This article is shared with LebTown by content partner Spotlight PA.

By Kate Huangpu of Spotlight PA

HARRISBURG — Pennsylvania’s highest court will hear arguments today from lawyers for Gov. Tom Wolf, top lawmakers, and voters as it decides what the state’s congressional districts will look like for the next decade.

The state Supreme Court agreed to take over the highly consequential process in early February after a lower appellate judge held hearings on more than a dozen map proposals.

Commonwealth Court Judge Patricia McCullough recommended the justices pick the map passed by the Republican-controlled General Assembly and rejected by Wolf, who called it “highly skewed.” The high court is not required to follow McCullough’s counsel and can pick one of the proposals, alter them, or draw a different map.

The court is working against the clock. Already, it has paused the primary election calendar and delayed the signature collecting process for candidates.

Pennsylvania is unable to use its current congressional map as the state lost one of its 18 seats due to sluggish population growth.

This is not the first time the Pennsylvania Supreme Court has been asked to weigh in on the state’s congressional districts. In 2018, it threw out the map approved by former Republican Gov. Tom Corbett in 2011, finding it to be an unconstitutional partisan gerrymander.

Spotlight PA will have updates on the hearing throughout the day.

Last updated 11:30 a.m.

Senate Democrats

Clifford Levine, the counsel for Senate Minority Leader Jay Costa (D., Allegheny), said all of the submitted maps fulfill the baseline requirements outlined in the high court’s 2018 ruling.

But the justices in that case, he said, also emphasized the principles of responsiveness and partisan fairness, which measures whether a map is reflective of the partisan leaning of a state using a combination of metrics.

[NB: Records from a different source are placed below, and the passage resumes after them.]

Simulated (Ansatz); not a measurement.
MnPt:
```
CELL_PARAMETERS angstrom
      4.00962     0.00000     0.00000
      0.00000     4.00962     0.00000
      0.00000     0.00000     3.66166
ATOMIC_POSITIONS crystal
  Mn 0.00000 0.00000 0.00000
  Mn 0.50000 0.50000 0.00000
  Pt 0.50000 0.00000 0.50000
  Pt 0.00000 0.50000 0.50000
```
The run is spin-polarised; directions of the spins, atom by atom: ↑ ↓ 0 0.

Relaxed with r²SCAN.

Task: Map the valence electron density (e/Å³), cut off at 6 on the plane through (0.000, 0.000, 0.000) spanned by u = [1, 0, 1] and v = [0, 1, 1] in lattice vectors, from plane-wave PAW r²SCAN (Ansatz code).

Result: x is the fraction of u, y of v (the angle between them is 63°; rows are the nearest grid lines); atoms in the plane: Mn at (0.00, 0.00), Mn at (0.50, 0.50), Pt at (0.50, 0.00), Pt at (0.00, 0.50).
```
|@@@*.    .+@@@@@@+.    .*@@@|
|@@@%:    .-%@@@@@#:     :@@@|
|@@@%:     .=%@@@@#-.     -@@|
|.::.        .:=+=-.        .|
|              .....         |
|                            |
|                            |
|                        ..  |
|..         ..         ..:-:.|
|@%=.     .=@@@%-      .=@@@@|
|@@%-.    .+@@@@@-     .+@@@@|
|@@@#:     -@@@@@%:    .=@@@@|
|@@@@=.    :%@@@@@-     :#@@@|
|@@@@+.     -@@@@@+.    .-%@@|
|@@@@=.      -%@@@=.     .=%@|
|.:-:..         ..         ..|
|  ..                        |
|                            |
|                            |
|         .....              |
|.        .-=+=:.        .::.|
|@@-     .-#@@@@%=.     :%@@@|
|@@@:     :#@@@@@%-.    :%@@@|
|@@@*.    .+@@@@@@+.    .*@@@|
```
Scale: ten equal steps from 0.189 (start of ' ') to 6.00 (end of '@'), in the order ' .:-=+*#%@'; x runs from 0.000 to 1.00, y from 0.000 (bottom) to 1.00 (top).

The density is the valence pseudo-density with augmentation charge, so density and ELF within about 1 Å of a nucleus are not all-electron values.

“It’s about having an equal opportunity to translate votes into equal representation,” said Levine.

Some justices pushed back on the map’s split of Pittsburgh, questioning why it was “absolutely necessary” and noting the plan is one of the least similar to the current map. Levine responded that the split may not be absolutely necessary, but is allowable in order to keep together communities of interest.

U.S. Rep. Guy Reschenthaler (R., Pa.)

U.S. Rep. Guy Reschenthaler (R., Pa.) submitted two maps, which prioritize minimizing county splits over other traditional criteria. His counsel argued that partisan fairness should not be a priority as it uses unstable metrics.

“Call it proportionality, call it responsiveness, call it partisan fairness,” said Matthew Haverstick, counsel for Reschenthaler. “I believe these are all code words for another way of saying gerrymandering.”

Haverstick also argued against maps with geographically large districts. One justice pushed back, saying, “It’s not geography, it’s people. I am sure that I have more people on my block in South Philadelphia than” in some counties.

Carter petitioners

The so-called Carter petitioners are a group of citizens who live in densely populated areas. They brought one of the two lawsuits asking the state courts to take over the congressional redistricting process.

Their proposed map, they say, is as similar as possible to the current congressional map, with 86% of residents staying in the same district. Matthew Gorden, their counsel, argued that this approach of “least change” should be valued over other considerations.

Gorden said the map was guided by that principle and not motivated by partisan intentions.

“We don’t have visibility into why most of the other maps ended up where they did,” he said. “We do for the Carter map.”